I looked at the stock after some years of it collecting dust and I got these flip dots :
- 210 rows of 7 dots, 10mm. That makes approx. 35×42px, 1470 total. The surface is barely enough.
- 2 arrays of 28×16px, with octogonal dots, 15mm. The can only be tiled into a 56×16px array.
- 3 arrays of 24×16 squares, 10mm pitch. They can be tiled into 24×48px but the surface is still too small.
And a couple of large arrays in bad shape and hard to drive.
I have several 28×7 arrays in 15mm but they can't be tiled vertically.
Sam tried to
- unsolder the flip dots, and failed
- hack/saw the extra PCB and failed.
Ideally the dots should be around 1 inch wide, or 25mm. That's 40 dots per mètre.
In the early days of the project, I tried to make a RGB LED array using strips but
- it was still expensive
- it draws a LOT of current to make something clearly visible in all conditions
- consequently it dissipates a LOT of heat, requiring an aluminium backplate for extra heat conduction, and clearance in the back to let the air flow.
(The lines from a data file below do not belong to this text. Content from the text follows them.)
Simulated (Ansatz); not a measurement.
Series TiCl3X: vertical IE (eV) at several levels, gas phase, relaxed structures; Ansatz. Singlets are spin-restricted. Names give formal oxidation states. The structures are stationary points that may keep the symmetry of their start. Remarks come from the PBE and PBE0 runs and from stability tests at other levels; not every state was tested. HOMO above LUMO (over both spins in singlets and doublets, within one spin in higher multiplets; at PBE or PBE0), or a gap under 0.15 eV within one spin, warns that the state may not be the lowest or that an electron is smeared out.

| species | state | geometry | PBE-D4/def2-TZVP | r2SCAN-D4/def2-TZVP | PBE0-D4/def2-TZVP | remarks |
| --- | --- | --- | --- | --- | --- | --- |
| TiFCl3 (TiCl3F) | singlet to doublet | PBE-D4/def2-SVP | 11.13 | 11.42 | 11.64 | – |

- Separator boxes must be built, with a proper optical design that diffuses the LED's spot without losing too much light/contrast
- It's still about as fragile as flip dots, without the noises or the null static current, and RGB strips are not ultra-reliable as well.
I don't have the budget to get modules from AlfaZeta so the last possibility would be to safely recover the 7× strips from Hanover modules, which is going to be a mess... It would require a whole box, or about 14 modules 28×7, to build a 64×42 array, supposing recovery was 95% good.